Takeaways from California's Record $12.75 Million GM Privacy Settlement

On May 8, 2026, California Attorney General Rob Bonta, together with the District Attorneys of San Francisco, Los Angeles, Napa, and Sonoma Counties, and with support from CalPrivacy, announced a $12.75 million settlement with General Motors LLC and OnStar LLC (collectively “GM” to resolve alleged violations of the CCPA, the Unfair Competition Law, and the False Advertising Law. The settlement, subject to court approval, arises from GM's alleged collection and sale of driving and location data from hundreds of thousands of California consumers through its OnStar connected vehicle service to two data brokers without adequate notice or consent. You can read the complaint here and the proposed settlement here. Below are some key observations.

1. The Massive Penalty

At $12.75 million, this is by far the largest CCPA penalty in California history, nearly five times the prior record set by the Disney settlement earlier this year. The penalty is also only part of the story. The settlement imposes substantial injunctive obligations on GM going forward, including restrictions on how it collects, uses, and shares connected vehicle data. Particularly notable is the contrast with the FTC, which in January 2026 finalized an order settling substantially similar allegations against GM with no monetary penalty. California is not standing still, and I don't see federal privacy preemption happening anytime soon.
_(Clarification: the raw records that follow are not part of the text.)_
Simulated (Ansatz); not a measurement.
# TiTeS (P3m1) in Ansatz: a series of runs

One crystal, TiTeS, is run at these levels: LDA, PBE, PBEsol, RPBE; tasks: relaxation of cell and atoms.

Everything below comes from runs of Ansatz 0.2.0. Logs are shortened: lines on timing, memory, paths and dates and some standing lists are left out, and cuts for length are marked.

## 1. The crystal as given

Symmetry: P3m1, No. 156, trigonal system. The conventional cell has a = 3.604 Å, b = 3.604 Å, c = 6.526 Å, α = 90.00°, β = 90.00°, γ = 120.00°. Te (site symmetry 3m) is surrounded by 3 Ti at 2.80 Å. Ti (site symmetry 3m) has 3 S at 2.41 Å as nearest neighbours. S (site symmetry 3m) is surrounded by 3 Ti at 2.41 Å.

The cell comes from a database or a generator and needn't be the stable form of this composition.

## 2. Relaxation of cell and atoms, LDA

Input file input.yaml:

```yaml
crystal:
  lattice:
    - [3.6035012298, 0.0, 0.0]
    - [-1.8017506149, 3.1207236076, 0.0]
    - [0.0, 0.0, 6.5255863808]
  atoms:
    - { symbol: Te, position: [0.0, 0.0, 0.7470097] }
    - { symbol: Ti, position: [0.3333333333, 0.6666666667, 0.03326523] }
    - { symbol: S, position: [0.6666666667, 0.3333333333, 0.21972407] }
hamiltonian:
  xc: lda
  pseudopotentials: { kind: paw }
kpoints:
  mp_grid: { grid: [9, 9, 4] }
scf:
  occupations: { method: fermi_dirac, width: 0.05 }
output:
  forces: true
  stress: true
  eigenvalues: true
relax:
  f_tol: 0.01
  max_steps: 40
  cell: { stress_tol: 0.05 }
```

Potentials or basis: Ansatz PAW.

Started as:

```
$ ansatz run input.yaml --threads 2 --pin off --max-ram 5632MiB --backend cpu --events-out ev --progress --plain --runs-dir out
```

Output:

2. The First True Connected Vehicle Case

There have been prior CCPA actions involving automakers but those arose from alleged opt-out and website violations. This case is specifically about vehicle-generated data, including precise geolocation, hard braking, hard acceleration, speed threshold crossings, seat belt usage, late-night driving, and trip time and duration. If you manufacture, sell, service, or build software for connected vehicles, this case is directly applicable to you.

3. A Perfect Storm of Violations

Even if you aren't in the connected vehicle industry, this case has important takeaways. There are takeaways relating to data brokers, notice and opt-out, sensitive data, purpose limitation, data minimization, investigatory response, data governance, de-identification, downstream obligations, and federal preemption. Together they explain why the penalty is so large. I further explore these takeaways below.

4. Data Brokers

Data broker cases are all the rage, and here we have one with real teeth. According to the complaint, from 2020 to 2024 GM sold the names, contact information, geolocation data, and driving behavior data of hundreds of thousands of Californians to LexisNexis Risk Solutions and Verisk Analytics, making approximately $20 million nationwide. Interestingly, the case was brought against the consumer facing brand selling data to a data broker, not the data broker itself. With the DROP deadline around the corner (August 1), expect more data broker cases.

5. Notice and Opt-Out

Another action involving failure to provide notice and opt-out for sales. But this one has a unique twist since it is for a connected vehicle, not a website, app, or CTV. GM's website privacy policy stated that GM sells personal information and provided an opt-out, but at the same time represented that consumer vehicle data would only be used to operate OnStar services. The opt-out had no effect on data flowing to the brokers, and, accordingly, consumers had no way to fully effectuate their opt-out rights. The takeaway is similar to that in Disney and Sling: an opt-out that doesn't cover all of your data flows isn't an opt-out.

6. Sensitive Data

While geolocation data has attracted significant regulatory attention in recent years, this case is the first CCPA case to expressly discuss geolocation data. According to the complaint, GM sold consumers' precise geolocation data, including the locations where consumers parked their vehicles, to Lexis without providing any mechanism for consumers to limit that disclosure. If your business collects or sells precise geolocation data, you need to review the CCPA's obligations for limiting the use and disclosure of sensitive personal information. The timing of this case isn't surprising. Virginia, Maryland, and Oregon all recently banned the sale of geolocation data. This is an area to pay attention to.

7. Purpose Limitation

This is the second CCPA enforcement action to address purpose limitation, following the AG's settlement with Healthline. According to the complaint, consumers understood their data was being collected to operate OnStar services, but they had no reason to expect it would be sold to data brokers to help insurers set premiums.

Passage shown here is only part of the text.